Picked up a piece from another blog that pointed to a "miniskirt war" on college campuses. Took people long enough to notice – but now I feel someone vindicated. Some folks out there on the 'Net have called me a pervert for even pointing it out, and Koreans think I'm crazy. But now that it's become a mini-"issue", I'll just take pleasure in saying, "See!? I told you it's not just me!"
I've taught a university class for the past few years here while not doing my dissertation research and have been pointing this out myself – the skirtlines 'round Seoul have been pretty crazy for a while now, and they're just getting all the more crazy.
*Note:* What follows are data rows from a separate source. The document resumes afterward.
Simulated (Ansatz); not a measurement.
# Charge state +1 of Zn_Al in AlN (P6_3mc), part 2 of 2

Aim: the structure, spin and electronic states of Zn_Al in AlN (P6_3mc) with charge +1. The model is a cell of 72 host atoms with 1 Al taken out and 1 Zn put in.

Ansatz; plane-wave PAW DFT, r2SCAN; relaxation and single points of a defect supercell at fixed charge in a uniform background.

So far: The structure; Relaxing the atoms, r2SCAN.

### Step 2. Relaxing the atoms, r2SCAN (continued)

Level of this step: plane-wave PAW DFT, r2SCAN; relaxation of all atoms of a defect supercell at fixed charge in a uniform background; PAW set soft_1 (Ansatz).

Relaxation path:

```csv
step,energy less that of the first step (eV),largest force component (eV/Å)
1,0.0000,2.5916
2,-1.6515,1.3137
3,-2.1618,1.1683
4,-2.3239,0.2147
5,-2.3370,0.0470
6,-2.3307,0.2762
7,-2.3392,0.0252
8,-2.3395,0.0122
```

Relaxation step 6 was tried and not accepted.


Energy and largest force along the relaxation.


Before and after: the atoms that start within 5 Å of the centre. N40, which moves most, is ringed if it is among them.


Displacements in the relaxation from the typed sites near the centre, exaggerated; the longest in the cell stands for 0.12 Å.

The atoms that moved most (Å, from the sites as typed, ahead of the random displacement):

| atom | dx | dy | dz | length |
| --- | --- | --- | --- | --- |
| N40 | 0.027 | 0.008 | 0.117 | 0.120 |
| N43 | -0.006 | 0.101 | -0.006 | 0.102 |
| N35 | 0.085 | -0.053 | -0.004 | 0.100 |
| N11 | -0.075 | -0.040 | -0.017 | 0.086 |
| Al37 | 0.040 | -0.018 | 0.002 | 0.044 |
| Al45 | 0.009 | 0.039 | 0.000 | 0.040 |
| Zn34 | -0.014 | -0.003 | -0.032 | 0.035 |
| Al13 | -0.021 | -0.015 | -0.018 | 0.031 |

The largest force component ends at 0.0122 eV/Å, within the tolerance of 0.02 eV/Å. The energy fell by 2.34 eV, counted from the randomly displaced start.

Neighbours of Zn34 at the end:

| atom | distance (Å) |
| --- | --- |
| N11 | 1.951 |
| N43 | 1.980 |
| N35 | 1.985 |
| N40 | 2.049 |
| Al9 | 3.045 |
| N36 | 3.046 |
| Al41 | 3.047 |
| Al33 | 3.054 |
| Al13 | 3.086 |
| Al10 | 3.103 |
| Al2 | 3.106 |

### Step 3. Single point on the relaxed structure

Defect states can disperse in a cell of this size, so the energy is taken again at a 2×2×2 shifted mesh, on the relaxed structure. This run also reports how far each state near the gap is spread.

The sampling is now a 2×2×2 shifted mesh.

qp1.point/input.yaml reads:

In my lecture last semester, one of the more risqué freshmen – who seemed really, really happy to get out of the school uniform she had been wearing for many years prior – used to come into class late all the time. That's not in itself problematic; the problem was with the clothes she was – or rather, wasn't – wearing. Her skirts we so short that I was kinda embarrassed to look, but then again, kinda tempted to look, but then I was I technically the "professor" giving a lecture, but damn, that skirt's unbelievable, dammit, I shouldn't look, don't look, don't look, oh my God, I've lost my train of thought, what was I saying again? I think I covered the fact that my mental train had temporarily left the tracks because of the nearly-naked and her 5-inch heels – but the students didn't notice, anyway; they were too busy being as distracted by her entrance as I had been. Boys were looking while not trying to look, while some girls rolled their eyes or snickered.
But the war is indeed on, people. I talk about female competition for the male gaze in some of my photo posts, but I think it's just getting worse. When I mention this to Koreans, they always dismiss my comments by reiterating the "fact" that Americans are the most risqué dressers in the world and that America is much, much worse than Korea because Koreans are conservative Confucians.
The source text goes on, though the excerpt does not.